Independent reviewer of terrorism legislation reports on "barely credible" Pope plot arrests
Categories: Latest News
Tuesday May 17 2011
|The Government’s Independent Reviewer of Terrorism Legislation, David Anderson QC, has reported on “Operation Gird,” the name given to the Metropolitan Police’s action against six Muslim men who were accused of “a plot to kill the Pope.”
Mr Anderson in the report released yesterday concluded that the “police acted responsibly and within the law in arresting the six men when they did” and that “the powers of search and seizure were appropriately used.” He goes on to add that he was “in no doubt that to be subjected to an armed arrest at their place of work was a shocking and disorientating experience” for the suspects and that “Whilst none of the men complained of any mistreatment during periods of detention, this too must have been a bewildering and unpleasant experience for them”.
He stated that “There is no reason to believe, with the benefit of hindsight, that any of the arrested men was involved in a plot to kill the Pope, or indeed that any such plot existed” and notes “at least three reasons for SO15 to react sceptically to the report:
a. The reported plot did not conform to any established pattern of intelligence.
b. It was barely credible that persons who were within a couple of days of executing an attack on the life of the Pope would have spoken openly of their intentions within the possible hearing of others.
c. The alleged conversation, unpleasant though it was reported to be, was at a far more general level than might have been expected from persons whose plans for an attack were already well advanced.”
On the role of the media in covering the arrests, the reviewer notes:
“There is no evidence that the police sought to exaggerate the significance of what had happened. Indeed, on the contrary, expectations were dampened from an early stage. The Friday press line from the Metropolitan Police stated “Initial searches have not uncovered any hazardous items”. By Friday afternoon, the BBC was reporting that “the arrests were carried out as a precaution”. Saturday’s Daily Mail was similarly low-key, emphasising that the arrests had been authorised after “only a short time to assess the credibility of the information”, that the response “reflected the nervousness” surrounding the Pope’s visit, and that that by Friday afternoon, “speculation was mounting that the suspects could be released without charge after the Pope leaves England tomorrow”.

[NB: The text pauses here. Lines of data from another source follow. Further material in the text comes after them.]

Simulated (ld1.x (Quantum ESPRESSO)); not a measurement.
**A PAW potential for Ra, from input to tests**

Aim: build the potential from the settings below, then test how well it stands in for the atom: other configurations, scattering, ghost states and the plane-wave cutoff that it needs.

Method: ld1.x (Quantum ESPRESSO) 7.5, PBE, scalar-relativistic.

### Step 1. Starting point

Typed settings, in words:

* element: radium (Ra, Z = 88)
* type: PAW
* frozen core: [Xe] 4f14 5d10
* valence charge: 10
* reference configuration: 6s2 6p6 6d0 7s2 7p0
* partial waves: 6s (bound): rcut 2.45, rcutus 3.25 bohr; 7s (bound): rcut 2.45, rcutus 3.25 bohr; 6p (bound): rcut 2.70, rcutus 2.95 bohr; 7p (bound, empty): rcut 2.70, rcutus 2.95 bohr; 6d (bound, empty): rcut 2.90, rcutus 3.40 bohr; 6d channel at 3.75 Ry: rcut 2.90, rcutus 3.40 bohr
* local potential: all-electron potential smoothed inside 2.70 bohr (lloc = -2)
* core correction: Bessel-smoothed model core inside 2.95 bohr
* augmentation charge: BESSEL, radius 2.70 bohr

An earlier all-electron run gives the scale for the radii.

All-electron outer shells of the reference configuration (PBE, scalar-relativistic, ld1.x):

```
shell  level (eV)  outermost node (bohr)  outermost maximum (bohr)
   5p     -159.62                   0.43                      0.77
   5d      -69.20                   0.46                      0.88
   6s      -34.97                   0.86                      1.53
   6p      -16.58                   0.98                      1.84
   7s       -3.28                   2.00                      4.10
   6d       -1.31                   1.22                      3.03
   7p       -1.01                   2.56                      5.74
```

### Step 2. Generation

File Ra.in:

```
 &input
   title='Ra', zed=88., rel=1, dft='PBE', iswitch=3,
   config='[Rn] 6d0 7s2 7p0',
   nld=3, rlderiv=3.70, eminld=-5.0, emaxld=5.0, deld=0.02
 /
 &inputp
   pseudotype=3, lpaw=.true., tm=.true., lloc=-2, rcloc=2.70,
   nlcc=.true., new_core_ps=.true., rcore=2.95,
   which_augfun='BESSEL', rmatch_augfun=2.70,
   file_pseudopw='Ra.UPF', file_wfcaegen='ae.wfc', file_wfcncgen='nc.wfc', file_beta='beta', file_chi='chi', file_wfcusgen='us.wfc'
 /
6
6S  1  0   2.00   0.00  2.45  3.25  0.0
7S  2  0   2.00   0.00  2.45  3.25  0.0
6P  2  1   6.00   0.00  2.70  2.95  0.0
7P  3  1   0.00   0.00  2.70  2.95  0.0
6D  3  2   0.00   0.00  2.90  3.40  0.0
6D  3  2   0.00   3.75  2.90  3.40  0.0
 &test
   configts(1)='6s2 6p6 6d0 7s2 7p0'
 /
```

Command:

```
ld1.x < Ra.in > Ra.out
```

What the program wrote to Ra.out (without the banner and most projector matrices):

“Such journalistic reticence was not universal. On Saturday, the Daily Mirror reported “The Pope is not the only VIP to be targeted by assassins dressed as street cleaners”, while the Daily Express led its front page with the banner headline: “MUSLIM PLOT TO KILL POPE”, stating “It is feared plotters with links to Al Qaeda planned ‘a double blow to the infidel’ by assassinating the head of the Roman Catholic church and slaughtering hundreds of pilgrims and well-wishers.” The Express reported “The alleged plot is believed to be the second planned assassination on the Pope recently” and cited a Vatican source as saying “Publicly the incident is being played down but privately arrests verge towards the serious side and came as a result of intelligence work”. The eventual release of the six men was reported in a single sentence on p.9 of the Monday edition.”
On the use of powers of arrests and detention under terrorism legislation on grounds of reasonable suspicion, Mr Anderson observed:
“Such exceptional powers however require exceptional vigilance in their exercise. The only lawful basis for a s41 arrest is a reasonable suspicion that the person arrested has committed a specified terrorist offence or has been concerned in the commission, preparation or instigation of acts of terrorism. Whatever the incidental benefits may be, it is not lawful to use the power purely out of caution, or purely for the purposes of gathering intelligence. Multiple precautionary arrests, made on no basis other than association with persons suspected of terrorism, will not be tolerated by the courts. The need for reasonable suspicion in relation to each individual under arrest must be kept firmly in mind both at the time of arrest and at the time of the regular reviews conducted by senior officers.
“I recommend that the s41 requirement for reasonable suspicion in relation to each person arrested be kept firmly in mind by all forces during future operations, as it was in this case, particularly in view of the security pressures that are likely to attend the forthcoming London Olympics.”